ULSTER Bank has been fined €4.6m by the Central Bank for failings around mortgage data it supplied to the regulator.
The fine would have been €6.5m, but the bank got a discount of 30pc for reaching a settlement with the regulators in the Central Bank.
Ulster Bank admitted to the breaches which mainly involved how it submitted returns on mortgage arrears.
An investigation by regulators found there was a failure to prepare proper returns.
There were questions around the integrity of the data supplied by the British-owned bank to the Central Bank.
Ulster Bank was told in 2013 that there were issues with how it was compiling data to meet what the Central Bank calls its Mortgage Arrears Resolution Targets.
But it was another two years before the bank acted to address the failings, the Central Bank said in a release.
“This inaction and delay by the firm is unacceptable and the Central Bank is treating such failure by the firm as an aggravating factor in this case,” the Central Bank said.

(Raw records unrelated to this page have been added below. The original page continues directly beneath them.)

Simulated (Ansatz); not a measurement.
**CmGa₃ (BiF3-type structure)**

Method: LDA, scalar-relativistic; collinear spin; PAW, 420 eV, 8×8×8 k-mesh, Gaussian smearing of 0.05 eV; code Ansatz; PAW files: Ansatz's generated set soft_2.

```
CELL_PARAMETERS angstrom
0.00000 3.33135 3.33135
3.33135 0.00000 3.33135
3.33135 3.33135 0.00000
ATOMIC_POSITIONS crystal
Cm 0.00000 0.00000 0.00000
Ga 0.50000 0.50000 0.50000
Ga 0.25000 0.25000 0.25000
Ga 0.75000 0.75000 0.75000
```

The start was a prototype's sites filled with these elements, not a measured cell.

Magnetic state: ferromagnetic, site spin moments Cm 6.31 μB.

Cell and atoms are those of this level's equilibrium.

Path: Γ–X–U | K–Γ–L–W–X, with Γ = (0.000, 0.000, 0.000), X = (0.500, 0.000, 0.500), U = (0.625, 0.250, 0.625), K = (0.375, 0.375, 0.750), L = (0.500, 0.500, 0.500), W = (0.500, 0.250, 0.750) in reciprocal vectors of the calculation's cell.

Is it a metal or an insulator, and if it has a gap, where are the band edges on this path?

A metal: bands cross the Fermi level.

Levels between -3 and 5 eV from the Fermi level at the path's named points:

It added that a further aggravating factor is the bank’s previous enforcement record, which has repeatedly identified poor governance practices at the firm.
The Central Bank’s Director of Enforcement and Anti-Money Laundering Seána Cunningham said: “Accurate and reliable data is vital to the Central Bank’s ability to monitor risk and supervise firms effectively, and to ensure the ongoing stability of the financial system.
“Effective governance is a fundamental part of ensuring data quality.”
She said banks must satisfy themselves that they have robust, effective and tested governance in place to ensure the quality of the data they manage and disseminate.